In a joint effort and rare demonstration of unity, Jewish and Arab residents of Hevron are beginning to repaint the city walls that have been desecrated and profaned with derogatory graffiti for over a decade.

Jewish residents, Israeli police and local Arabs are coming together in this highly contentious area in an effort to restore and repair the city to its undefiled state, before anti-Semitic and anti-Muslim graffiti came to be one of its most notable traits, Israel’s Hebrew daily Maariv reported.

Following the barrage of Arab attacks in 2001, which reached its peak when an Arab sniper killed 10-month-old infant Shalhevet Pass at the entrance to Hevron’s Avraham Avinu neighborhood, the Israeli political and military leadership decided to isolate the Jewish community and close Arab shops in an effort to safeguard the small Jewish population from the continuous onslaught.

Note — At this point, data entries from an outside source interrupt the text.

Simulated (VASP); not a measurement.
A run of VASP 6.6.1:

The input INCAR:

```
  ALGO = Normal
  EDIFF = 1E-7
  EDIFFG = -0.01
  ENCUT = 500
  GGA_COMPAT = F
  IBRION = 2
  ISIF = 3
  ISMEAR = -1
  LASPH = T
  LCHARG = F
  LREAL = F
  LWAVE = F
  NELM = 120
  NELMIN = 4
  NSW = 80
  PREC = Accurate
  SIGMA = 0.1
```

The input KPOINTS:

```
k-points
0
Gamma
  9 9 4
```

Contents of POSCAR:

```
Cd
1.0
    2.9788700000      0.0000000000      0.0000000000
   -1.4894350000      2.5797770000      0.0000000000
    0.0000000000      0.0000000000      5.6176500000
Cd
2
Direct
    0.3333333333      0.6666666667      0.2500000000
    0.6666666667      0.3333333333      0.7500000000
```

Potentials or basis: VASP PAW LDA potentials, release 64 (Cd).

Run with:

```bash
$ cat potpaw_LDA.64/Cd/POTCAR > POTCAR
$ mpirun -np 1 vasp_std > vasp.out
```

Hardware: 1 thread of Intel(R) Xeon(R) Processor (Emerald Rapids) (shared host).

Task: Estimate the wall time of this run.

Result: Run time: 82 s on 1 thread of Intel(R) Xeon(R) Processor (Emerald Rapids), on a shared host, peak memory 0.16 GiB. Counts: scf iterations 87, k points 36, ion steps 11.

In the proceeding years, graffiti, against Jews and Muslims alike, has come to conceal the beauty and allure of the ancient city and area surrounding the Cave of the Patriarchs.

Most of the graffiti appears on David Hamelech Street, the main street in Hevron adjacent to the Jewish community. Among the slogans appearing on almost every wall or storefront are “Death to the Jews,” “Stop the Occupation,” and various other expletives in Arabic, English and Hebrew.

However, ten months ago, when Barak Arusi was appointed to lead the police unit in charge of the area surrounding the Jewish holy site, he avowed, as one of his first projects in his new post, to initiate a campaign to cleanse the city, according to Maariv.

He then turned to Noam Arnon, a leader of the Jewish settlement in Hevron, and the two enlisted the help of the local Jewish residents to paint adjacent shops and stores that had been defaced.

After it became apparent that the paint was being supplied by Israel, the Arabs residents agreed to join the process, realizing that their shops—some of which are still in operation-- would benefit from the project as well.

In recent weeks, the Hevron police, together with professionals, cleaned, painted and polished the city.  

Incidentally, a number of European radical left-wing activists have managed to vandalize some new doors, which were then repainted in only one day.

"One of the things I learned in the army is that when a place is clean and orderly, there is a decline in violence,” Arusi told the Hebrew daily. “I definitely believe that dirt and vandalism awaken the violent instincts in people and stimulate incitement.”

“I hope that the cleaning operation will help in creating a sense of calm in the city,” he added.